Question

A sample of size 4 is drawn with replacement be the first part of the problem and without replacement be the second part of the problem, then from an urn containing 12 balls, of which 8 are white, what is the conditional probability that the ball drawn on the third draw was white, given that the sample contains 3 white balls?
A. $\dfrac{1}{4}$
B. $\dfrac{1}{3}$
C. $\dfrac{2}{3}$
D. $\dfrac{3}{4}$

Answer 1

Hint : We have to draw 4 numbers of balls containing 3 numbers of white balls from total 12 numbers of balls having 8 numbers of balls so we have to apply permutation method accordingly because permutation is used in case of arranging the objects in order and here we have to find the probability that the ball drawn on the third draw is white, which is a case of order or arrangement rather than only selection.

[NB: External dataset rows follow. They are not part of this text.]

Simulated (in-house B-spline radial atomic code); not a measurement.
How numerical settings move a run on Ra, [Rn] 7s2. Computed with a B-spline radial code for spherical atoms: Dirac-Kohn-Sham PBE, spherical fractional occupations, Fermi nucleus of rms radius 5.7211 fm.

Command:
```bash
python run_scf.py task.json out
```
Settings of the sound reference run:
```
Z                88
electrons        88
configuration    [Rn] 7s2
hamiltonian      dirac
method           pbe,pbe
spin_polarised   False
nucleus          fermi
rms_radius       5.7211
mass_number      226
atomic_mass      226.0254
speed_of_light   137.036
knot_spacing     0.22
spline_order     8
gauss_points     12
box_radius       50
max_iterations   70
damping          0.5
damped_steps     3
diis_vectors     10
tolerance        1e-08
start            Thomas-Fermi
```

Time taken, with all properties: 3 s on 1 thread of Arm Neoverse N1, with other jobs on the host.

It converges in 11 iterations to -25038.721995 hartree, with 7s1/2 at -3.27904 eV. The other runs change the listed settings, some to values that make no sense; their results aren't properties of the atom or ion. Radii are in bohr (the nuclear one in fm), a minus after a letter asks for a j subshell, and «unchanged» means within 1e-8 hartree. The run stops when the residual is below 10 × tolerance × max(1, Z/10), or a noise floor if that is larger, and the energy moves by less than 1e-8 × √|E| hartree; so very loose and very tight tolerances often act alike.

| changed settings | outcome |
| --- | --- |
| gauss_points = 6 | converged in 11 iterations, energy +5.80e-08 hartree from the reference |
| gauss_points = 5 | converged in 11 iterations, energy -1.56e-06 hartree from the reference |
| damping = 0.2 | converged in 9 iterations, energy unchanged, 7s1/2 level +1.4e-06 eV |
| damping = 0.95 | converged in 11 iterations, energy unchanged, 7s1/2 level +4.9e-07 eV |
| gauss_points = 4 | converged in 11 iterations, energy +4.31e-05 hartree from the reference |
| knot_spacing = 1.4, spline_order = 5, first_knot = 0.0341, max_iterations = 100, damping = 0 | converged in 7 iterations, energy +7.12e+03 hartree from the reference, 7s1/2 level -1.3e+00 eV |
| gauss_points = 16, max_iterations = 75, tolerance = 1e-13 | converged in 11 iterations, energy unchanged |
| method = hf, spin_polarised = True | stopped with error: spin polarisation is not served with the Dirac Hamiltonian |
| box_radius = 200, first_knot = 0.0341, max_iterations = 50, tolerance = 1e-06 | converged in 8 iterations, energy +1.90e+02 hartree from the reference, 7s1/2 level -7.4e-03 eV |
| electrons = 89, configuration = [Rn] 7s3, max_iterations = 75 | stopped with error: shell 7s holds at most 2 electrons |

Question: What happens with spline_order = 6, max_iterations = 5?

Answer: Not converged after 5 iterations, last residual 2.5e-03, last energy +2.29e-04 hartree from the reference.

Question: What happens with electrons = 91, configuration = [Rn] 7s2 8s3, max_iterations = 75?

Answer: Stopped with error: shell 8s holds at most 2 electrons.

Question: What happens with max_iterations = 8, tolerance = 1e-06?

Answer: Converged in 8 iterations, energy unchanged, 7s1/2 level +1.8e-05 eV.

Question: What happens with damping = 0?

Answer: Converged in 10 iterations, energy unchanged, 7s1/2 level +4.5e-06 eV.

Complete step-by-step answer :
Let A denote the event that the sample contains exactly three white balls and let B be the event that the ball picking from the urn takes the condition of with replacement.
So, P(A)= $\dfrac{8}{{12}} \times \dfrac{8}{{12}} \times \dfrac{8}{{12}} \times \dfrac{4}{{12}}$
P(AB)= $\dfrac{8}{{12}} \times \dfrac{8}{{12}} \times \dfrac{8}{{12}} \times \dfrac{3}{{12}}$
Therefore​, probability that the ball drawn on the third draw was white $P(\dfrac{B}{A})$ will be given by $\dfrac{{P(AB)}}{{P(A)}}$ = $\dfrac{3}{4}$
Condition 2: Sampling without replacement
Similarly let A denote the event that the sample contains exactly three white balls and let B be the event that the ball picking from the urn takes the condition of without replacement.
So, P(A)= $\dfrac{8}{{12}} \times \dfrac{7}{{11}} \times \dfrac{6}{{10}} \times \dfrac{4}{9}$
P(AB)= $\dfrac{8}{{12}} \times \dfrac{7}{{11}} \times \dfrac{6}{{10}} \times \dfrac{3}{9}$
Therefore​, probability that the ball drawn on the third draw was white $P(\dfrac{B}{A})$ will be given by $\dfrac{{P(AB)}}{{P(A)}}$ = $\dfrac{3}{4}$
So, the correct answer is “Option D”.

Note : As said permutation is used in case of arranging the objects in order. When the order of the objects matters then it should be considered as Permutation and when the order does not matters then it should be considered as Combination. So do not confuse using permutation, when required, instead of combination and vice-versa.